Director: Robert Zemeckis
Starring: Joseph Gordon-Levitt, Charlotte Le Bon, Ben Kingsley, James Badge Dale, Ben Schwartz
As a director who often leaves a reasonable period of time between his movies, it’s fair to say that we approach each Robert Zemeckis film with the utmost of interest and expectation. When you possess a back catalogue that includes Back To The Future, Who Framed Roger Rabbit? and Forrest Gump, then the assumption is that something rather special could be on its way.
That very assumption can be applied to his latest offering, The Walk, a story of one man following his impossible dream and showing courage and bravery along the way.
Philippe Petit (Joseph Gordon-Levitt) is an artist forever looking for his greatest body of work to showcase to the world. Living in France and earning a limited amount performing his wire acts in front of the crowds, Philippe is taught the majesty of performance by mentor Papa Rudy (Ben Kingsley).
With Papa Rudy’s experienced mind offering him invaluable advice and his partner Annie (Charlotte Le Bon) supporting him as his hopes and dreams get bigger, the Frenchman embarks on his most audacious stunt yet – a high-wire act between New York’s Twin Towers. Banding together a team of experts to help him on his ‘impossible mission’, Philippe must remain calm, confident and composed as his life depends on it.

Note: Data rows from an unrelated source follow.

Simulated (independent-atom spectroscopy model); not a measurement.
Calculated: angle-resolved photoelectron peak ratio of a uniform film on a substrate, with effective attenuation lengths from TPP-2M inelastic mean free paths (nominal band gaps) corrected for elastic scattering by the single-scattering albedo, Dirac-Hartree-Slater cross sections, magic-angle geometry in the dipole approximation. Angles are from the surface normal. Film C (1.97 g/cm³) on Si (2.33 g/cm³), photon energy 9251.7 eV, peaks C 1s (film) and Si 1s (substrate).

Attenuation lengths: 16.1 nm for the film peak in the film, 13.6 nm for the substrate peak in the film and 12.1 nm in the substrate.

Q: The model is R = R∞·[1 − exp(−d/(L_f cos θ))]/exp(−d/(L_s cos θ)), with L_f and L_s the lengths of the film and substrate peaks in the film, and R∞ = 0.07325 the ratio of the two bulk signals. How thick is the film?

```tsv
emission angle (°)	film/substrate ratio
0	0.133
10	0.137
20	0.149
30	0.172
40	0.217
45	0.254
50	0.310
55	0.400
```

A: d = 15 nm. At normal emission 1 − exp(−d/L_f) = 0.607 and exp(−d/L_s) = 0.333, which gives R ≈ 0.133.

As audacious as Petit’s very own stunt performed in 1974, the very thought of a filmmaker looking to replicate the dizzying heights of the World Trade Centre is one that makes the mind boggle. True to his film catalogue, Robert Zemeckis is never one to shy away from an engaging and engrossing story, once again bringing to the fray an undoubtedly inspired and magnetic tale.
Building the real-life character of Petit up from his origins in high-wire performing to the very moment in which he takes on his impossible dream, Zemeckis draws in the audience, along with the special talents of Gordon-Levitt. Petit may be an often arrogant and cocky individual, but his passion and drive for something incredible draws us to him. Those around him are coaxed in by his brilliance and we as an audience are ultimately led across the wire to support him in every challenge he faces. This is all portrayed superbly by an ever-impressive JGL, wistfully gracing us with his on-point French accent and beautifully poised narration that drives the film on perfectly.
His support too is commendable, with Ben Kingsley playing the mentor with the utmost of ease, while the likes of James Badge Dale, Ben Schwartz and crew all add that extra layer of excitement and togetherness for the focus characters.
Where the film especially excels is in the exceptional directing talents of its veteran master of ceremonies. Zemeckis knows how to make the audience tick and his combination of slick storytelling combined with tension and visual splendour combine to create one of the surprise hits of the year so far.
While we blissfully build up to the ultimate moments in which we are prepared to witness in the main wire act, Zemeckis cleverly weaves a tapestry of event preparation that is just as fresh and attention-grabbing as the ‘main event’. For every laugh within the collective group of Petit’s men, there is a moment of tension striking widespread fear into us viewers as final preparations hit snags. As for the actual moments in which our man hits the wire for his terrifying stunt – it’s beauty personified, in both presentation and sheer cinematographic precision.
With every inch of New York privy to the naked eye, Zemeckis and his team send us into a dreamscape, cleverly coated by clouds, only to be cleared in an instance to provide the most death-defying of stunts providing brutally heart-stopping views. Every camera swoop defies gravity, every step provides a skipped beat of the heart, and each second finds us clutching at the arms of our seats. These are moments built for IMAX and 3D.
The Walk is a showcase of human spirit, emotion and heart, as well as daring us to stomach the divine views of the cloudy realms in which the daring Philippe Petit challenged himself to walk among. Beautifully presented, in both human connectivity and eye-catching grace, this is one of the breakout surprises of 2015 so far and demands your attention.